My current research investigates the connection between topographical art and landscape history in North Western Italy. It is part of a three years' Leverhulme project titled British amateur topographical art and landscape in NW Italy 1835-1915 which is led by Professor Charles Watkins (School of Geography) in collaboration with Dr Ross Balzaretti (School of History).

By looking at topographical views and historical photographs produced by British amateur artists who travelled or resided in the Italian Riviera and the Alps, this project aims to analyse the hidden histories of amateur topographical views and examine them as visual evidence for landscape history.

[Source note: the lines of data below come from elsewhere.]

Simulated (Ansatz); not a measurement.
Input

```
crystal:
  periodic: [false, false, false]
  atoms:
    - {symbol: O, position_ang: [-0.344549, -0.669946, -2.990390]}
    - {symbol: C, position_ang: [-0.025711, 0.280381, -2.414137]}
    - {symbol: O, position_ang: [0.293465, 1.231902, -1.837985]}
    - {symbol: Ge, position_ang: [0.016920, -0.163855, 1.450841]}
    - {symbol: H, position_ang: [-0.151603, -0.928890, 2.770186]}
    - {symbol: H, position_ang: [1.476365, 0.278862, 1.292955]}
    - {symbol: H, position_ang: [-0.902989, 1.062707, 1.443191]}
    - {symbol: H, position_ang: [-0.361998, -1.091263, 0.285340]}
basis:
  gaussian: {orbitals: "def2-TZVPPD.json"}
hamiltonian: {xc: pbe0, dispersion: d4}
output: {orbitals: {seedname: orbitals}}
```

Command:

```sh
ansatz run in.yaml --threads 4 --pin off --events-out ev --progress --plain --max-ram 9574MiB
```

There are five objectives:

  1. Who were the British artists making topographical view in North-Western Italy c. 1835-1915?
  2. What were the main subject depicted by amateur topographical artists? Creation of a database
  3. What were the interconnections between topographical art and photography?
  4. What is the cultural significance of amateur topographical art?
  5. Can topographical art be used to improve landscape management?

Archival research will be carried out in public and private archives in Italy and the UK in order to gather and identify a substantial number of topographical views (drawings, watercolours and prints) and photographs. The project uses a multidisciplinary approach linking topographical views to field data, historical cartography, written sources (archival papers, guidebooks) and oral sources to develop specific research themes concerning the landscape history of the Riviera and the Alps. The use of GIS and digital visualisation software (Google Earth 3D model) will help to establish connections between the historical views and contemporary landscapes. The project will also provide a thorough biographical context for members of the British community in Italy who were amateur artists and examine the cultural significance of their art within their community and in Italy.

I hold active collaborations with Italian institutions such as the DISTAV (Department of Earth, Environment and Life Sciences) of the University of Genoa, the CNR IRPI (Italian National Research Council) of Turin and the Natural Park of Portofino.

Past Research

In my PhD I focussed on amateur topographical art in Central-Easten Liguria (1770-1840) looking into the biographies and artistic production of English and Italian artists and focussing on the landscape history of the Scrivia Valley and the Eastern Riviera (Genoa, Portofino, Sestri Levante).